Solomon's wisdom test
At a Glance
- Central figures: Makeda, queen of the south, ruler of a kingdom rich in gold and spice; Solomon, king of Israel, builder of the temple in Jerusalem; Tamrin, Makeda’s chief merchant.
- Setting: Jerusalem and the court of Solomon, as told in the Kebra Nagast; Makeda’s journey from her kingdom to test the fame of Israel’s king.
- The turn: Makeda presents Solomon with riddles and trials to measure his wisdom, and Solomon answers every one - then devises a test of his own.
- The outcome: Makeda acknowledges Solomon’s wisdom as genuine, abandons the worship of the sun and moon, and embraces the God of Israel before returning south carrying Solomon’s child.
- The legacy: The Solomonic dynasty of Ethiopia, which traces its origin to the union of Makeda and Solomon, and the line that would one day bring the Ark of the Covenant to Aksum.
Tamrin came home from Jerusalem talking. He could not stop. He had been to Solomon’s court with six hundred camels loaded with frankincense, gold, and black wood, and what he had seen there had ruined him for ordinary conversation. The temple. The cedar pillars brought from Lebanon. The throne with twelve carved lions. The king who sat on it and spoke to foreign ambassadors in their own languages, who settled disputes between farmers and princes in the same afternoon, who called birds out of the sky and they came.

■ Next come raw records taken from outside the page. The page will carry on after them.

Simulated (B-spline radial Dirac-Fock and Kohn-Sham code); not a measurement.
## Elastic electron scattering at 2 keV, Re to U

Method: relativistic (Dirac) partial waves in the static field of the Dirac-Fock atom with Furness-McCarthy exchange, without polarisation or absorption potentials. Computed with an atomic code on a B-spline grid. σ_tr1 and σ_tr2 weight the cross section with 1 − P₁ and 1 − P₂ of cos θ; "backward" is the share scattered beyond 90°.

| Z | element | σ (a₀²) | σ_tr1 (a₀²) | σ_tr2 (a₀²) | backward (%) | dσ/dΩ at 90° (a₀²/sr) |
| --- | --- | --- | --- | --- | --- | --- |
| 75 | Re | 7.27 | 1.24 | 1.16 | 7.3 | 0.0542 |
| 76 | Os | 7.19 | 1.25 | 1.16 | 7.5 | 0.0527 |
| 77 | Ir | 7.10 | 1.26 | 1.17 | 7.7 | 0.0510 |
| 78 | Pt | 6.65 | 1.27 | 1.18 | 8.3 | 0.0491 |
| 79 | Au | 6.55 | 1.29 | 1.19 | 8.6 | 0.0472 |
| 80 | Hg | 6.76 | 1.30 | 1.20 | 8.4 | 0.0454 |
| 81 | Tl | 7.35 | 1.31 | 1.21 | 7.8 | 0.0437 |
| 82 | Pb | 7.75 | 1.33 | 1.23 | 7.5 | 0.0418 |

Makeda listened. She listened for days. Tamrin spoke at meals, on walks through the palace grounds, in the evening when the fires were lit. He described the way Solomon’s servants moved - silent, precise, anticipating his hand before it gestured. He described the water channels cut through stone. He described a judgment Solomon had given between two women who both claimed the same child, and how Solomon had offered to cut the child in half, and the true mother had cried out, and Solomon had known.
Makeda sat with this for a week. Then she called her caravan masters and told them to prepare.
The Caravan South to North
The journey was not short. Makeda traveled with seven hundred and ninety-seven camels, mules beyond counting, and wagons loaded with gifts - balsam, sapphires, gold in bars. Her attendants numbered in the hundreds. She did not travel as a petitioner. She traveled as a queen going to meet an equal, or to determine whether an equal existed.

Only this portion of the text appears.